Features

Poll shows support for death penalty drops

The Associated Press
Friday November 03, 2000

 

LOS ANGELES — Support for the death penalty in California has dropped 20 percent in the last decade, according to a Los Angeles Time poll. 

The poll, published Thursday, found that 58 percent of those surveyed supported the death penalty, down from 78 percent in 1990. It also found that 44 percent of residents opposed a moratorium, while 42 percent supported one. 

The findings come at a time of intensifying national scrutiny of capital punishment and the decline is in line with similar trends in other polls. 

In March, a Gallup poll found that 66 percent of Americans back the death penalty, a 19-year low. 
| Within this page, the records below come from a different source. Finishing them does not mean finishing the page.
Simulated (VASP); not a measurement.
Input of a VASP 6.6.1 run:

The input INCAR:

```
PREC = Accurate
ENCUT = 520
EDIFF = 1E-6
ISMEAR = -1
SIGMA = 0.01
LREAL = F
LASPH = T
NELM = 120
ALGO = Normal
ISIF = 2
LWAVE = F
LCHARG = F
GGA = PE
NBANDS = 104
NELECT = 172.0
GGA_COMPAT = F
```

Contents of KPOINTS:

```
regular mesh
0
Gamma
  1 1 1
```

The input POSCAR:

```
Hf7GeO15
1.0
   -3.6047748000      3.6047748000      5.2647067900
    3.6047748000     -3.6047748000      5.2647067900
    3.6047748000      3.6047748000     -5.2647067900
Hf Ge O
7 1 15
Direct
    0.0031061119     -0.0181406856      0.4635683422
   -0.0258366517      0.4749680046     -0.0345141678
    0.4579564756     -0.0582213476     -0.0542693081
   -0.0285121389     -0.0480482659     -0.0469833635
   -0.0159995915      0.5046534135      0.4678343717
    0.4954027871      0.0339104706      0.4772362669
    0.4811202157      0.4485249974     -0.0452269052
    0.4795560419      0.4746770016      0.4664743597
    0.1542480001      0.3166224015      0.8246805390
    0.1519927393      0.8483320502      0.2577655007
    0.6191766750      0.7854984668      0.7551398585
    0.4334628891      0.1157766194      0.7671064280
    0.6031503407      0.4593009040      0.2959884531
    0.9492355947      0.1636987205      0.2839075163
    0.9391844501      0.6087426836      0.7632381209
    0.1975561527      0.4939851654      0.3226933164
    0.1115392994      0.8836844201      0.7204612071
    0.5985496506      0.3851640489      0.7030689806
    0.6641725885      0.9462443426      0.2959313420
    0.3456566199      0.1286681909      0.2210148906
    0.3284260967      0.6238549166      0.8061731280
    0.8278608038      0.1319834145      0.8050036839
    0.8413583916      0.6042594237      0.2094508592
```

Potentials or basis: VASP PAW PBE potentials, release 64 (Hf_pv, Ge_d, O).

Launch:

The Times Poll found that opposition to the death penalty in California was strongest among blacks, with 49 percent disapproving and 42 percent approving. Support was strongest among whites, with 66 percent approving and only 30 percent disapproving. 

Gov. Gray Davis has voiced firm support for execution “as a matter of deep conviction.” He has rejected all three requests for clemency that have come before him since he took office in January 1999 and has repeatedly said he opposes a moratorium on executions. 

Lance Lindsey, director of Death Penalty Focus, a San Francisco-based group that opposes capital punishment, said he believes that “a large part of the reaction is a backlash to what is going on in Texas.” 

Texas has executed 232 people – more than any other state – since the Supreme Court permitted the reinstatement of capital punishment in 1976. 

 

California has the nation’s largest death row, with 577 inmates, but has had only eight executions since reinstating capital punishment. 

Experts also believe the findings reflect the growing concern over how the death penalty is administered and the widespread publicity about wrongful convictions around the country — including 13 in Illinois in recent years. 

The Times poll surveyed 1,837 California adults from Oct. 19 to 23 and has a margin of sampling error of plus or minus 3 percentage points.